This article was produced with ProFinity Insurance Services.
Gia Snape of Insurance Business sat down with Jamie Orye of ProFinity Insurance Services, about costly misconceptions around errors and omissions (E&O) insurance for technology-forward firms.
The proliferation of technology firms in various sectors—from marketing and media to recruitment and accounting—means a rise in businesses needing tech E&O coverage.
But just because a company provides technology services or products doesn’t mean that its E&O claims are tech-related.
The challenge lies in the fact that many firms straddle the line between providing technology and professional services, creating exposures that are missed by certain policies.
Some tech firms, such as IT staffing agencies and advertising firms, may overlook non-tech professional exposures, like overlooking a critical detail in a background check or running ads in the wrong geography, which can lead to financial losses for clients. These claims are often not covered by standard tech E&O policies.
“Many firms see themselves as purely providing technology services, but that’s not always the full picture,” said Jamie Orye, an underwriter at Profinity Insurance Services, a managing general agent. Established in 2020, Profinity specializes in various professional liabilities, including tech, cyber, and media risks.
“It’s important to realize that many firms have exposures beyond tech that many technology E&O policies don't cover,” Orye told Insurance Business.
Orye emphasized the key to determining coverage for tech E&O was whether there was a failure in the technology product or the technology service provided.
Take the case of the IT staffing firm, for example. “The firm is hired to supply programmers or business analysts, professionals offering tech services. But the issue arises when they place someone who isn’t qualified—perhaps they didn’t check their references or vet their skills properly—and it results in a financial loss for the client,” said Orye. “That’s not a failure of technology. It’s a failure in providing their professional services.”

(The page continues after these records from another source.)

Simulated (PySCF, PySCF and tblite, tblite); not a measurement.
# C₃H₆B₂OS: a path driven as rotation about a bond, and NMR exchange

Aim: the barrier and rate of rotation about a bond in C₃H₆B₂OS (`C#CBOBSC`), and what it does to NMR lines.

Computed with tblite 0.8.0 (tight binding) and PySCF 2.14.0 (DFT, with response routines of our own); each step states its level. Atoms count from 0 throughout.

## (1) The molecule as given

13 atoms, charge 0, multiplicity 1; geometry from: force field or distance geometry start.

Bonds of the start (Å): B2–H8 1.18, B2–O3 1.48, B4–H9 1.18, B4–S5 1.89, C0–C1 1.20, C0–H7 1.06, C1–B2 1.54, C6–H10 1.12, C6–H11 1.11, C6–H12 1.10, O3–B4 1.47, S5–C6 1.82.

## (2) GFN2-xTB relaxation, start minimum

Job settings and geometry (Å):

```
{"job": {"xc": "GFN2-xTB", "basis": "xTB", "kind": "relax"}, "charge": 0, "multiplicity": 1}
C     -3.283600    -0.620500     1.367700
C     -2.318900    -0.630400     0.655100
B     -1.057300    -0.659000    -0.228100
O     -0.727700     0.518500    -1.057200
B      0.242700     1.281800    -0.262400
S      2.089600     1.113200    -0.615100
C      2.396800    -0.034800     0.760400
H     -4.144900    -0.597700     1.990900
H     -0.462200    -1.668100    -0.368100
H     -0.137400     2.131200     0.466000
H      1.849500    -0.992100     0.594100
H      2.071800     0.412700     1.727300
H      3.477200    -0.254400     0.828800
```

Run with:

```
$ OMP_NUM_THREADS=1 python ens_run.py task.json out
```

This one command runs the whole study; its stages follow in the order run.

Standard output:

Many E&O forms in the market only cover tech services or products, which leaves these other exposures unaddressed. Advertising agencies can also fall into this grey area, according to Orye.
“Most advertising agencies today are doing website design and digital advertising, which likely fall within the definition of technology services. But if they’re consulting on a television ad or giving creative advice, that’s not a technology service, and many forms in the market don’t cover that exposure,” he said.
Another example Orye shared involves a firm that provides software for railroads. The company offers technology to help clients manage railcars, tracking when they need maintenance or where they are in real time. Additionally, they offer project management and scheduling services that have nothing to do with the software itself.
Many similar firms are cropping up in the tech space that feature a technology platform as their core product but supplement it with ancillary services that aren’t directly related to tech. The latter is where the potential coverage gap lies.
“A lot of forms only cover technology services, and that’s where the issue arises,” Orye said. “Firms are often exposed to professional liability risks that aren’t covered under standard tech E&O policies.”
The complexity of business models, where firms provide both products and services, means that brokers need to be particularly vigilant in understanding their clients' full range of activities. Brokers play a crucial role in making sure these exposures are properly addressed.
Orye’s solution to this issue comes in the form of broader policy language. At ProFinity, the policy forms he uses offer a more comprehensive grant of professional liability coverage, encompassing not just technology services and products but also non-tech professional services, media, and cyber.
“A lot of times, a broker will ask, ‘This client is only covered for tech services, but they’re also doing these three things that aren’t covered. Can you address these exposures as well?’ It’s an opportunity to write better business and protect the client from risks they didn’t even realize they had,” Orye said.
This broader approach, he believes, is key to ensuring that firms are fully protected in today’s rapidly evolving landscape. The insurance industry needs to evolve alongside the businesses it serves. As technology firms continue to expand into new areas, their insurance coverage needs to follow suit.
“It’s about thinking through all of what they do. Do we provide a tech product? A tech service? Are there other things we do as a business that don’t fall into those categories?” Orye said. “It’s not enough to just look at the technology side of things.”